Toto Wolff has revealed how he convinced Lewis Hamilton to stay at Mercedes F1 at the end of the 2016 Formula 1 season.

While the season had been a successful one for the German team, taking both Drivers’ and Constructors’ Championship victory, Hamilton had clashed with teammate Nico Rosberg on several occasions.

Rosberg eventually claimed his first world title ahead of Hamilton, who defied team orders during the final race of the season in a bid to steal it for himself.

While his German teammate’s shock retirement just days later made a Hamilton departure from the team less likely, there was still a need to calm tension within Mercedes.

Comparing the relationship to that of a marriage, team principal Wolff has revealed how a discussion in his kitchen helped him and Hamilton work through their issues.

“We met at the Christmas party in my home in Oxfordshire that December, reluctantly,” Wolff revealed to The Times.

“I said we need to decide whether we want to work together or not. ‘You want to win as a driver, I want to win as a team.’

“Sometimes our different agendas are going to lead to conflict and we need to decide whether we can cope with that situation. We were in my kitchen.

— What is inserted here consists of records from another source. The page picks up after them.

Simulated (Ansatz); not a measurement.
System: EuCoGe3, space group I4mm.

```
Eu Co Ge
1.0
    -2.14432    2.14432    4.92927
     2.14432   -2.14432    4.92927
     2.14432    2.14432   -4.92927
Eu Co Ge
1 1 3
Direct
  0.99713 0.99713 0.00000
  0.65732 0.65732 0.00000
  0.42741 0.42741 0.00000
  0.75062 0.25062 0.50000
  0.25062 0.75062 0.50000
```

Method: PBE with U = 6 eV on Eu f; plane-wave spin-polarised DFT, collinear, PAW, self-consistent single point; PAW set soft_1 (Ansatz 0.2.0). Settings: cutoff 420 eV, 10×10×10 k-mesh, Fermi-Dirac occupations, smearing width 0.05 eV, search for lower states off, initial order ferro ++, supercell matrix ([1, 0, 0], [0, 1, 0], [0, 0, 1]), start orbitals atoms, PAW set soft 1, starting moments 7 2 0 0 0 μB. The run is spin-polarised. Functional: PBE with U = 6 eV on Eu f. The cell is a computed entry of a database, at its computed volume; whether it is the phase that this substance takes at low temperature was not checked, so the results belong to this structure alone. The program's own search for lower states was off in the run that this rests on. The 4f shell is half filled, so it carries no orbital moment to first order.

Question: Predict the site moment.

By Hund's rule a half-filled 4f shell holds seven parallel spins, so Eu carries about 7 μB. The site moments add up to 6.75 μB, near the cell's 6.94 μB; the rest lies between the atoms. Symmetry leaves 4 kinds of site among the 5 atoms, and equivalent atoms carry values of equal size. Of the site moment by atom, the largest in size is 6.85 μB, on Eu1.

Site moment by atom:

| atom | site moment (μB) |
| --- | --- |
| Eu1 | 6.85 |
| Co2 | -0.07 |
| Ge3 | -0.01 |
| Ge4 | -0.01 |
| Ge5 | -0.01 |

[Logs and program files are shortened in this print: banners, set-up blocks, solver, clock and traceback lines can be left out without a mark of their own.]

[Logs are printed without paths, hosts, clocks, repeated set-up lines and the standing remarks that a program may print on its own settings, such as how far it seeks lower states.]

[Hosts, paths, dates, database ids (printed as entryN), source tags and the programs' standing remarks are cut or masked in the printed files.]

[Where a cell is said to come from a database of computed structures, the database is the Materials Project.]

“I said to him, and [Wolff’s wife] Susie didn’t much like this analogy, that even though Susie and I might disagree about something, it would never come into my mind to divorce.

“‘And it’s the same with you Lewis,’ I said. ‘I don’t want a divorce. You’re the best driver. I want you in our car and we want to provide you with the best car.’”

“We kind of went into this discussion at loggerheads and then, after four or five hours in the kitchen, we found ourselves on a totally different level.

“A purely business-related relationship had become a personal relationship. He’s a friend.

“Doesn’t mean we don’t argue anymore, but now Lewis’s success is the team’s success, and the team’s success is Lewis’s success.”

Hamilton followed the discussion by winning the next four world titles, taking his personal tally to a record-equalling seven.

He missed out on a fifth Drivers’ Championship in a row by finishing second to Max Verstappen in Abu Dhabi in December.

The 37-year-old will combine with a new teammate in compatriot George Russell during the 2022 F1 season, which begins in Bahrain on Sunday 20 March.